Discover your writing quirks and use them to your advantage.

- BY PAUL NICOLAUS

Embrace Your Strange

John Steinbeck kept precisely one dozen pencils atop his desk. Agatha Christie snacked on apples—in the bathtub—while mapping out murder mysteries. Colette plucked fleas from her French bulldog's back until she felt prepared to write. Weird? Perhaps. Effective? It sure seems like everything worked out for these scribes. Let's face it: Words flow in mysterious ways.

In Odd Type Writers, Celia Blue Johnson reminds us that the literary world is filled with plenty of examples of strange, shocking, and hilarious habits that some of history's greatest writers have put to good use on their way to winning major awards, wide acclaim, and legendary status.
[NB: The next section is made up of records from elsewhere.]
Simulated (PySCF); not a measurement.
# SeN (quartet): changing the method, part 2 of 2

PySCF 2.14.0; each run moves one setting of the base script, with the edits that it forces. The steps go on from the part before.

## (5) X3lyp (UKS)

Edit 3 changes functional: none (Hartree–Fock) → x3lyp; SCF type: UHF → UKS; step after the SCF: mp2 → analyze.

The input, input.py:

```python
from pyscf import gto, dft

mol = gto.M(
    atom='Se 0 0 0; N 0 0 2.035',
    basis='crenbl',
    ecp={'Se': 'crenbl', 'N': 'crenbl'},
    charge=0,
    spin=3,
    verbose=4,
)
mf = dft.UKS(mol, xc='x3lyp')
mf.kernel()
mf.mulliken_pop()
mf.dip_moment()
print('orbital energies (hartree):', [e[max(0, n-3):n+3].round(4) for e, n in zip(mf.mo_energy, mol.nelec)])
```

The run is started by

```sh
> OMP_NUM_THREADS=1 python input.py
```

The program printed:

The reality is that many writers—famous or not—have their own little eccentricities, and in many instances, they end up evolving into assets that boost creativity and authenticity. So, instead of staring at a blank notebook or screen for hours on end, try putting some extra effort into discovering and embracing the wonderful peculiarities that happen to work well for you.

WHY SOME QUIRKS WORK

It turns out that our habits help provide an element of psychological comfort and safety. They act as triggers, signaling to the brain that it's time to stop procrastinating and start creating. Routines can serve as anchors for focus or imaginative thinking, and embracing them might just help nurture your unique voice.

“A lot of habitually creative people have preparation rituals linked to the setting in which they choose to start their day. By putting themselves into that environment, they start their creative day,” Twyla Tharp points out in The Creative Habit. To help illustrate, she highlights composer Igor Stravinsky, who would enter his studio, sit down at the piano, and play a Bach tune every morning.

“Perhaps he needed the ritual to feel like a musician, or the playing somehow connected him to musical notes, his vocabulary,” Tharp explains.